Why now
Corporate sustainability teams face a dilemma. Voluntary carbon markets remain mired in credibility problems, yet companies still have reasons to fund climate action beyond their own value chains. Science-Based Targets initiative guidance on Beyond Value Chain Mitigation calls for significant investment in climate solutions—but the dominant instrument for doing so, the carbon credit, was designed for a different purpose and carries growing reputational and integrity risk.
At the same time, biodiversity commitments under frameworks like the Global Biodiversity Framework and TNFD are creating new obligations that credit markets are not equipped to serve.
Contribution capital addresses both.
What contribution capital is
Contribution capital is funding provided to credible climate and nature programs, linked to rigorous measurement, where funders make transparent claims about what their funding enabled—without asserting that outcomes offset or neutralize their own emissions.
This is not unstructured philanthropy. Contribution claims can be rigorous, verified, and audited. The difference is that the rigor serves transparency about real-world outcomes rather than the fiction of fungible emission units.

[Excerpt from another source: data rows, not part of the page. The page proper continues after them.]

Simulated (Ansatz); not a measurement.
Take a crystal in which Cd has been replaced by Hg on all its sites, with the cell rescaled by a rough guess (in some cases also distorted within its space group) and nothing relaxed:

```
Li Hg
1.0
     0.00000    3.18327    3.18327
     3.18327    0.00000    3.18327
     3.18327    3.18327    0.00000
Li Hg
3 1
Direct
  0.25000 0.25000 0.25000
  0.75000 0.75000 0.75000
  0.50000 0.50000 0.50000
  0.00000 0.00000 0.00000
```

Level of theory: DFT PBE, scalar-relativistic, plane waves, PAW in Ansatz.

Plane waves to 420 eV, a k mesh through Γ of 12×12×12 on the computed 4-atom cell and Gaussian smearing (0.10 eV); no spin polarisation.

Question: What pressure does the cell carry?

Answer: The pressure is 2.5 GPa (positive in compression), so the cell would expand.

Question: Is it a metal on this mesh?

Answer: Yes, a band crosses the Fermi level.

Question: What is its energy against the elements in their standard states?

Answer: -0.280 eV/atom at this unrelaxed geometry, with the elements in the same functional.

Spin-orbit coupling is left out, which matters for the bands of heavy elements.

A company deploying contribution capital can truthfully say: we funded this work, through this intermediary, under this governance, and here is what it achieved. Multiple contributors can claim participation in the same outcome—proportionally, transparently, and without conflict. This reflects how landscape outcomes are actually produced: through collective action over time.
How claims work
The contribution claims ladder provides a graduated accountability framework. Claims strengthen as evidence accumulates—from funding deployed, through activities verified, to outcomes measured. This solves a critical timing problem: companies can make defensible claims from the moment of disbursement, rather than waiting years for verified outcomes.
Each claim specifies its evidence level and timeframe. The ladder never produces an offset claim—even at the highest rung, the framing is ‘contributed to,’ not ‘neutralized.’